‘Look, he’s got your t-shirt on Dave.’
‘Oh yeah, look’ Dave grins, turns from the woman I presume is his wife and opens his denim jacket to show me his t-shirt which does indeed have the same Fila logo as the workman in Duane Hanson’s Lunchbreak (1989), part of the current exhibition at the Serpentine’s Sackler Galleries. I moved out of the way so Dave could pose for a photo alongside the life-sized model of a builder leaning on some scaffolding.
Hanson’s work does look amazingly lifelike: as I was looking at a sculpture of an elderly couple sitting on a bench, the visitor standing next to me told me she kept expecting them to move. So did I. At a glance their stillness isn’t even a problem. These aren’t renaissance figures engaged in wrestling a snake, they’re ordinary people taking a rest from mundane tasks like mowing their lawn.
With the total lack of barriers between artwork and viewer there’s sometimes little reason to presume certain especially contemplative visitors are not also artworks, or that the lonely baby in a pushchair hasn’t been abandoned by a visitor whose love for art has overwhelmed their parental instincts (it hasn’t, it’s a sculpture). The gallery attendants seemed especially practised in smiling politely when people joke that they also might be artworks – this happened five or six times during my visit.
‘Hey, he looks like my old mate Gary. Hey Gary!’ I ran into Dave again on my second trip around the small exhibition space. He was waving at a man sitting on a wooden box holding a sign saying ‘Will work for food’ (another artwork, Homeless Person, rather than a member of staff).
Most people, Dave included, seemed to have enjoyed their visit to the gallery. They pose alongside works, talk to them, and post photos on Instagram (‘#duanehanson’). The ‘I could have done that’ factor, which prevents so much contemporary art from being widely accepted and engaged with, doesn’t apply here: Hanson’s skill in creating these sculptures is admirable.
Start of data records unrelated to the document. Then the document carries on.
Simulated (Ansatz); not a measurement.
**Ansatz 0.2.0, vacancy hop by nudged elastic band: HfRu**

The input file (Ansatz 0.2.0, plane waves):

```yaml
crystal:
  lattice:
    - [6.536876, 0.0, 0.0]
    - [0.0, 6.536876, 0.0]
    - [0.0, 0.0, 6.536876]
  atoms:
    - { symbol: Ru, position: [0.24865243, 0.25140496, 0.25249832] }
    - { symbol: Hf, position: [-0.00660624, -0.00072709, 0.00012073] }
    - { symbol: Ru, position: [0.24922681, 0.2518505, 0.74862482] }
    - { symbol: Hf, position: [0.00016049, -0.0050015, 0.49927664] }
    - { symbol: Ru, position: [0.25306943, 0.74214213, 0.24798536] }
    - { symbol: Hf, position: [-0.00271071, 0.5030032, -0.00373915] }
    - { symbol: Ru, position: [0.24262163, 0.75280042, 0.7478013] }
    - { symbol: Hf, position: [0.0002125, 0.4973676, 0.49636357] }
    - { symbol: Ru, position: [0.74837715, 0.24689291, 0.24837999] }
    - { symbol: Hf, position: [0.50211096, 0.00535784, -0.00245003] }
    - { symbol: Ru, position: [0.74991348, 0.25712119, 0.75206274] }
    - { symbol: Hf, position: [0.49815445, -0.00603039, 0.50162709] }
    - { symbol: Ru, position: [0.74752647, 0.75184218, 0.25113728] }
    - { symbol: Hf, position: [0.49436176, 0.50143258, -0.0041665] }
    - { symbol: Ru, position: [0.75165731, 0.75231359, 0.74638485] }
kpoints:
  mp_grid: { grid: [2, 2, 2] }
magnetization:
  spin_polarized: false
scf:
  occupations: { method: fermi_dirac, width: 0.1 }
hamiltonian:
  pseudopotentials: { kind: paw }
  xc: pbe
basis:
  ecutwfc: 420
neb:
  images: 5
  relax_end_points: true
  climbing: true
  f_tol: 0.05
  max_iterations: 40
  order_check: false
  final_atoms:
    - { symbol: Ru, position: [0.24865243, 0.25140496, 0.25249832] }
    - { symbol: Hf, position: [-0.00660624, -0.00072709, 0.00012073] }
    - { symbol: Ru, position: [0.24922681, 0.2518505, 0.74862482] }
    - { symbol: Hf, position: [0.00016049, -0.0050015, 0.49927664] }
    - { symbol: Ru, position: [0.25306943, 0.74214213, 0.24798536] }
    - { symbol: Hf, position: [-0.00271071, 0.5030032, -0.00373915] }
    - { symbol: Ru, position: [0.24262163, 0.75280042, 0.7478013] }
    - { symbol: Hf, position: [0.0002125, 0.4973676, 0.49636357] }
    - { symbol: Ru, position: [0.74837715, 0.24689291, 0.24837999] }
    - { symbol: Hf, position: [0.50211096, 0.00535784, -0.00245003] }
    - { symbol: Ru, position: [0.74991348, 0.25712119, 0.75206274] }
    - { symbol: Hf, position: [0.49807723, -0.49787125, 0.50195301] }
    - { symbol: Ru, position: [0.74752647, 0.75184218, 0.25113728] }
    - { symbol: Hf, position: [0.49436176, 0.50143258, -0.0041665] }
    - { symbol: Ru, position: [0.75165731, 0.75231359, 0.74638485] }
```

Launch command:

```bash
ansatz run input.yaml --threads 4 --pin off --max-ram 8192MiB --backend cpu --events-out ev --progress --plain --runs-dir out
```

The artist understood the value of his craft and utilised it to make artworks entirely suited to a public gallery in the middle of London’s main park. ‘For me, realism is only a means to an end – a challenge to communicate my ideas and feelings about the world in which we live.’ … ‘Those of mostly ordinary people of the lower-class, working type who face the daily hardships life creates: a sense of alienation, forlornness, fatigue and frustration, which all of us have faced from time to time.’
‘Duane Hanson’ is at the Serpentine Sackler Gallery, London, until 13 September.